Hit the Road: Photographers Travel
Photography and travel have been linked since the invention of the camera. As early as “Excursions Daguerriennes” (1842) photographers have travelled to exotic and distant locations to bring back images that establish the reality of places for armchair adventurers. Today, beautiful photographs of faraway places are standard fare in thousands of postcards, calendars, popular magazines and social media platforms, creating, for all of us, a mental visual archive of places we have never been, and a stereotyped image of every location for the vicarious traveler to dream of and the camera-laden tourist to emulate.
Exhibitions presented at Fotofestiwal Lodz in 2016 address the theme of travel, but they are less concerned with the glossy fantasies of popular culture than they are with the photographer’s experience in new places, the viewer’s response to it and the complex communication between them. What happens when photographers leave their familiar territory for new cultures, places and people? How do they wrap their heads around the foreign and attain some understanding of it and how do they then use photography to communicate that understanding to people whose exposure to pictures of a place is their only knowledge of it? This broadest possible survey of “travel photographs” goes beyond the beautiful cliché and the picture postcard stereotype and expands the genre to include conceptual art, photojournalism and documentary.
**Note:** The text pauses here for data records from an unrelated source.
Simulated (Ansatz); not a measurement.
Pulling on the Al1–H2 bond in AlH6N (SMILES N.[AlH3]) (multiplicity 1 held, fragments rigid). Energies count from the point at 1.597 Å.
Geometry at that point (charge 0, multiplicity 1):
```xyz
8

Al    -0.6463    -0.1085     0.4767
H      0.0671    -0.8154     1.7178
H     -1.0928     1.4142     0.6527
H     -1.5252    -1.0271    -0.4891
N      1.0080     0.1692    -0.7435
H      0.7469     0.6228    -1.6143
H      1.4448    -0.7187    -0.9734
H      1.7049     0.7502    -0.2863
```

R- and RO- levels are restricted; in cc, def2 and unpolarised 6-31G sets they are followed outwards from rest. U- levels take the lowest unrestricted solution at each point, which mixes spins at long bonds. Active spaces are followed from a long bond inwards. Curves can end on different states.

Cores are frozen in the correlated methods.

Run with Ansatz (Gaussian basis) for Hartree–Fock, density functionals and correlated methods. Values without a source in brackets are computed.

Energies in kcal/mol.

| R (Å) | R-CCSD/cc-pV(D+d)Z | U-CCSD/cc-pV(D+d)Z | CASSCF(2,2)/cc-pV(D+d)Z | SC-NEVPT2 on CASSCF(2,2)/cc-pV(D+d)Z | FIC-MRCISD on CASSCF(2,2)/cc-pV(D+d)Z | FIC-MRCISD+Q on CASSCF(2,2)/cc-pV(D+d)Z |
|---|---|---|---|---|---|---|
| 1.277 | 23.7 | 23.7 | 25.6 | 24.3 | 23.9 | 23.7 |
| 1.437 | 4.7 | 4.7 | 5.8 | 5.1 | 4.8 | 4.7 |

Fotofestiwal presents monographical exhibitions and group shows that address our theme. The artists represent eleven countries and three continents and the places they photographed cover the planet. Our principal contemporary survey is “Road Trips”, eight artist’s installations that consider travel in both history and recent practice and combine a variety of techniques and technologies to express the experience of seeing a new place for the first time. “Flâneur: New Urban Narratives” displays the results of three non-Polish photographs commissioned to explore Lodz and present their findings in an innovative outdoor installation. Current events force us to acknowledge that not all travel is pleasant, safe or by choice. “Displaced” features work by five artists and an activist organization that responds to the world refugee crisis with a rich photographic vocabulary that goes well beyond the images in the daily news.
In two historical offerings, Hit the Road includes “CHIM: David Seymour Citizen of the World” which features the work of the Polish-born photojournalist and founder of Magnum Photos, while “Robert Rauschenberg Travels” focuses on the Rauschenberg Overseas Cultural Interchange, known as ROCI, the great American artist’s ambitious international program of exhibition, art-making and friendship, with an emphasis on his 1989 work in the USSR and the goal of world peace.
In the spirit of Robert Rauschenberg, Fotofestiwal explores the ideas of photography and travel in the belief that international and intercultural understanding is both possible and necessary, and that the immediacy and encyclopedic nature of the photograph is a valuable tool towards that end. The annual international gathering in Lodz is an opportunity for learning, acquaintance and dialogue.